I carry a cell phone for exactly one week per month – that’s it. I only carry it then because I have to when I’m on call for my job. I hate cell phones, and have no use for one, personally. I don’t text, or download apps or any of that other crap.
BUT I will say this. There is absolutely no reason whatsoever to ban hands-free devices. If you do that, you have to ban conversation while driving, because it’s the same thing.
Let’s set a goal: Everyone tell a bureaucrat to got to HE** today.
“Distracted driving can be unsafe, but a nanny state on steroids kills liberty.”
The premise of liberty is that exercising yours does not infringe on mine. This may be one of those cases where it does. You are not free to do something which endangers my life without my consent and a texting driver does exactly that.
The optimal approach is debatable but the danger is undeniable.
“The recommended federal ban on phones while driving is a solution in search of a problem.”
Liberal nanny state do-gooders are themselves solutions in search of problems. The real solution is to simply outlaw stupidity. Texting while driving is stupid, but so is jumping off a roof on a skateboard, and that’s not illegal. Bro John makes a good point re: unintended consequences.

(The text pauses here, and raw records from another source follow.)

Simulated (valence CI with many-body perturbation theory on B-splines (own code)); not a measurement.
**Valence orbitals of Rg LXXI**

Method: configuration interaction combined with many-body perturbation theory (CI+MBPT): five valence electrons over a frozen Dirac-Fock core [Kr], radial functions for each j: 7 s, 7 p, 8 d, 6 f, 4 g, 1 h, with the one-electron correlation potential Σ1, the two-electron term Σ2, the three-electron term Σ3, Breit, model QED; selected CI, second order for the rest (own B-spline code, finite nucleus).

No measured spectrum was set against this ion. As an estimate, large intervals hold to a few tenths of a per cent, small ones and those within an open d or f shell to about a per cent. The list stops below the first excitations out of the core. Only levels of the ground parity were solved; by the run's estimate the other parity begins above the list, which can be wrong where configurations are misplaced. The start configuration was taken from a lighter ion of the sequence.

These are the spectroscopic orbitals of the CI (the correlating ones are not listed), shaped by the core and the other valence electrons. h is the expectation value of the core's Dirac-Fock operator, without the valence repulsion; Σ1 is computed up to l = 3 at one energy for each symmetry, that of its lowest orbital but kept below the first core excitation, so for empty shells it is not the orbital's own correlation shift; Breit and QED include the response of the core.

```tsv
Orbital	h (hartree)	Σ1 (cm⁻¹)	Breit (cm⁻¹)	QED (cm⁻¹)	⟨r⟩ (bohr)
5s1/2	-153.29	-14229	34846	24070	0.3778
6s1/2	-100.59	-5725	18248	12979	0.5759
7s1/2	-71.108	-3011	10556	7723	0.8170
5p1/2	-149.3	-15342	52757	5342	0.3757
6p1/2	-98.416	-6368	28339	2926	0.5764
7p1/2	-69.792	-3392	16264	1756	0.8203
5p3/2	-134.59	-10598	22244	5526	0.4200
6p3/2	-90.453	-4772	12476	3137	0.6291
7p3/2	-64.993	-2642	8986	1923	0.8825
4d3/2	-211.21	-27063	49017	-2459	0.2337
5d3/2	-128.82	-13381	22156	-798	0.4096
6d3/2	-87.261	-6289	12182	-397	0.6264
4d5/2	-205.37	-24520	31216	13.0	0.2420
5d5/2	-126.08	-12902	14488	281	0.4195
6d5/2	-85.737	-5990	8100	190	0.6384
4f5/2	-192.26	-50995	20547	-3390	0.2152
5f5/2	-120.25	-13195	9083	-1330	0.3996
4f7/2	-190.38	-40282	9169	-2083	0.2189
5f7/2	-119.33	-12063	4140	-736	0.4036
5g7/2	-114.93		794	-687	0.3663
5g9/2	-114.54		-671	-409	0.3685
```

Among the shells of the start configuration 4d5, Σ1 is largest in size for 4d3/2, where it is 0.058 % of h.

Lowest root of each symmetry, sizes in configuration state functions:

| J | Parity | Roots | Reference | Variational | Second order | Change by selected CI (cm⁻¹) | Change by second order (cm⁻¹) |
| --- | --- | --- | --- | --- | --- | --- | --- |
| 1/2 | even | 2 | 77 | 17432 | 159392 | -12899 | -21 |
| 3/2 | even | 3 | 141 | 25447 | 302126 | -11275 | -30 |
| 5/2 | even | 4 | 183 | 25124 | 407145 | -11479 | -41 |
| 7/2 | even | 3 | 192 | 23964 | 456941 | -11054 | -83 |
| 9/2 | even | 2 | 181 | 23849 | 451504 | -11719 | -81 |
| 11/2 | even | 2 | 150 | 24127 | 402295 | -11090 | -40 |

sinz54, how is driving is a privilege? Private citizens invented cars, built roads to drive them on, and travel is an unalienable right. Who is the government to tell me I can’t operate a vehicle that I paid for on a road that I also paid for, so long as I cause no harm to others? Why am I even required to get a govt-issued driver’s license, again, as long as I cause no harm to others? Most (including me) would agree that some regulation (DLs, speed limits, seat belt laws, DWI laws, vehicle registration, liability insurance, etc.) is necessary (to avoid harm caused by the stupids) but I reject the premise that driving is a privilege and that we should somehow get down on our knees and thank our imperial government superiors for granting it to us.
If wearing seat belts is safer, aren’t wearing helmets & fire suits and having NASCAR-style roll cages in every vehicle also safer? Why aren’t those required? If you say “Well, those cost too much”, then the issue becomes cost and not safety. Safety is what we’re talking about (texting) and in essence what seat belt requirement & anti-texting laws amount to are getting a little bit pregnant. If the SOLE issue is safety, then we should allow no vehicles or drivers on the road that don’t meet NASCAR safety rules, at a minimum. Moreover, if texting while driving is outlawed, shouldn’t eating, drinking coffee, playing with the radio, putting on make-up, reading a GPS map, and everything else people do while driving also be outlawed? The problem is, safety isn’t the sole issue. Being controlled and told what to do and not do by nanny-state liberals is a big part of what this is about.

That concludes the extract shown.